Two of the four meals were served on a carpeted floor sitting Indian style. While sitting on the floor was difficult, I managed to shift around enough that my legs didn’t go dead or experience any sharp pains. Despite this shifting, I enjoyed all sorts of dishes totally foreign to me. At the first house in Shiraz, a young couple prepared for me and my guide a wonderful array of dishes including kalam polo (a traditional Shirazi rice with crispy potato), khoresht bamieh (okra stew), halim bademjan (pureed eggplant with rice), mahi ba hashu (fried fish), and a beautifully presented dessert called ranginak, made with mashed dates, flour, oil, and nuts–all topped with coconut flakes, crushed walnuts, and cinnamon.
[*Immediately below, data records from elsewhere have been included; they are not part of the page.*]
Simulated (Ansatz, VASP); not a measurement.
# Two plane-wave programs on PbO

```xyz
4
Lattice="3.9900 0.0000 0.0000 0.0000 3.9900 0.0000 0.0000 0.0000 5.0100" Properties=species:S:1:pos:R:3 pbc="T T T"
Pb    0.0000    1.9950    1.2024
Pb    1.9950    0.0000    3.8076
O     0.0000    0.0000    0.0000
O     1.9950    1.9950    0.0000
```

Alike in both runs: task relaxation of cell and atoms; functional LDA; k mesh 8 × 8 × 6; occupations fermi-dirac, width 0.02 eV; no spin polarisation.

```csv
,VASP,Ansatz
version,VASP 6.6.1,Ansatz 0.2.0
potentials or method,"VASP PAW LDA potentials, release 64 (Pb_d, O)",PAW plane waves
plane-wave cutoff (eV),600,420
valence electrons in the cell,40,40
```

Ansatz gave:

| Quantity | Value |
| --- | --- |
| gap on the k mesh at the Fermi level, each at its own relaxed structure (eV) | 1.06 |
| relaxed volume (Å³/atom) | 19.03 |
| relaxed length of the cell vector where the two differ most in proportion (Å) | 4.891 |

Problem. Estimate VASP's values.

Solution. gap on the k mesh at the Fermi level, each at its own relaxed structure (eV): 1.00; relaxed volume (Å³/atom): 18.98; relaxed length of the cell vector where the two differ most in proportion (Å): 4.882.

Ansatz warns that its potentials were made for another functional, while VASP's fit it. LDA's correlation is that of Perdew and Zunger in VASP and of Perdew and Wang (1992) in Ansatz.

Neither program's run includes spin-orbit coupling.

At the next home, in Yazd, I was introduced the world of pickling. I’ve pickled a few items here in the United States, including, well, pickles. But did you know that you can pickle just about anything? The family I ate with brought up from their basement some garlic that had been pickling for years. The garlic was pungent and vinegary as you’d expect but let off a salty burst of flavor that is truly hard to describe. The family served us shooli, khoresh-e fesenjān, and more delicious halim bademjan.
The family in Kashan also cooked up an amazing meal. Walking me through each step of the process, our host’s sister and mother prepared a variety of foods including ash-e jo (a barley soup with beans, onions, pumpkin, fried mint, and beet root) and shefte sumac, (fried meatballs of ground lamb, chickpeas, onion, and salt).
On my last night, I gorged myself at a family’s apartment in southern Tehran, sampling dishes such as khoresht with turkey, more ash-e jo, and doogh, (a yogurt drink with mint).
My Tehran meal was the perfect ending to an eye opening trip through one of the most misunderstood countries on Earth. I’ve only been back two weeks and have already visited the Middle Eastern aisle at an international grocery store I frequent in Washington, DC and bought some sumac and pomegranate molasses, which I used to make a very tasty salad dressing.
I hope Iran and the United States can one day mend their testy relationship, which has discouraged Americans from even considering Iran as a travel destination. As long as this psychological barrier remains, Americans will continue to miss out on the wonderful world of Persian food culture and other interesting facets of daily life in Iran. I’m so glad that I decided to go on the trip, even after a few days of second-guessing the wisdom of going in the first place. I got a small taste of Persian cooking, explored the colorful and fragrant bazaars, and enjoyed the company of ordinary Iranian families over delicious home cooked meals. If you’re considering traveling to Iran and are on the fence about going, just go. You’ll be confronted with smiles and and handshakes, not stares or suspicion. Knowing that you’re welcome there makes the food taste so much better.